Mount Guiting Guiting: Journey to G2

Mount Guiting Guiting – Photoby Henson Casalem

Pinoy Trails Contributor Jes Aranzaso tells us the story of climbing Mount Guiting Guiting, which is among the most difficult mountains to climb locally in the Philippines.  It’s definitely adding a big check mark on a mountaineers’ bucket list.

Mount Guiting Guiting (G2)

Team G2

Thursday, April 28, 2016. I started the day unusually early because I had to cram preparing and packing my things for the climb. I was too lazy last night as I also arrived home late and extremely tired from work. “Kaya na yan bukas. Konti lang naman din dadalin kong gamit at ayokong magbuhat nang masyado mabigat sa G2,” I told myself. I managed to finish everything by 8am, just one hour before my planned time to leave home for the Jam Liner terminal in Buendia.

I suggested to Henson and Darryl to meet at 11am to have time for lunch near the bus terminal. Henson and I ate unli-rice meals at Mang Inasal, saying to ourselves “You’re gonna need this carbo-load, anyway.” Darryl came full just when we were done eating so we immediately proceeded to the terminal. Ken already advised that he was on his way and already near. When Ken, Denver and Maria finally arrived, we boarded the bus to Batangas Pier at around 1pm, and mostly slept in transit.

To The Pier

After two and a half hours, I woke up realizing we were near the port, as shown by the cargoes stacked around on both sides of the road. We got off the bus after a few minutes and found Jaypee, Mikee, couple Erwin and Marianne just on the other side of the fence. The other group (organized by Sir Migs) who has the same itinerary with ours was also there. They were 13, and we were 10. Good thing we decided not to bring tents anymore, but only hammocks, sleeping bags, and tarp, since the spaces on the campsite would be limited.

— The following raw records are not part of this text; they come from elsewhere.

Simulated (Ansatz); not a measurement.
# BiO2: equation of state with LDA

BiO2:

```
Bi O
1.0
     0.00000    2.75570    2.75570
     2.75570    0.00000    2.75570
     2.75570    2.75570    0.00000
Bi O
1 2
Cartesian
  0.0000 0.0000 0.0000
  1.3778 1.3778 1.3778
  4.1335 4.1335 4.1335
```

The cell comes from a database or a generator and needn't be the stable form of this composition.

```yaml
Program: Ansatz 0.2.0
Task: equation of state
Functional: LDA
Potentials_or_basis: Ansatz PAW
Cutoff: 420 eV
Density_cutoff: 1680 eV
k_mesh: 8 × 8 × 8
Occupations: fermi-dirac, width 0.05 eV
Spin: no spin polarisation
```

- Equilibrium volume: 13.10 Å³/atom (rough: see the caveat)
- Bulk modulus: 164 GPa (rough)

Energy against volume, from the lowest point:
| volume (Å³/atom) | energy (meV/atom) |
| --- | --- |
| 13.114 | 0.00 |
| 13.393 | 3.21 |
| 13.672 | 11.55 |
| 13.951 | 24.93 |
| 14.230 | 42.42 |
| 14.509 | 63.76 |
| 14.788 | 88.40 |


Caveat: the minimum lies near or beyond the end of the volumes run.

Excitement sank in entering the passenger boarding gate. At the same time, my stomach seemed to feel numb; I couldn’t say if it was hunger or what. Henson surmised that it was nervousness, too. Yeah, after all, this would be my first 9/9 climb. Although I have read about the difficulty and hiking-related deaths in the mountain, I was still clueless how to feel. All I knew was that it would never be an easy feat, otherwise everyone would do it. Mount Guiting Guiting would be just like any other crowded mountain near Manila.

“Life, they say, is not meant to be lived in one place”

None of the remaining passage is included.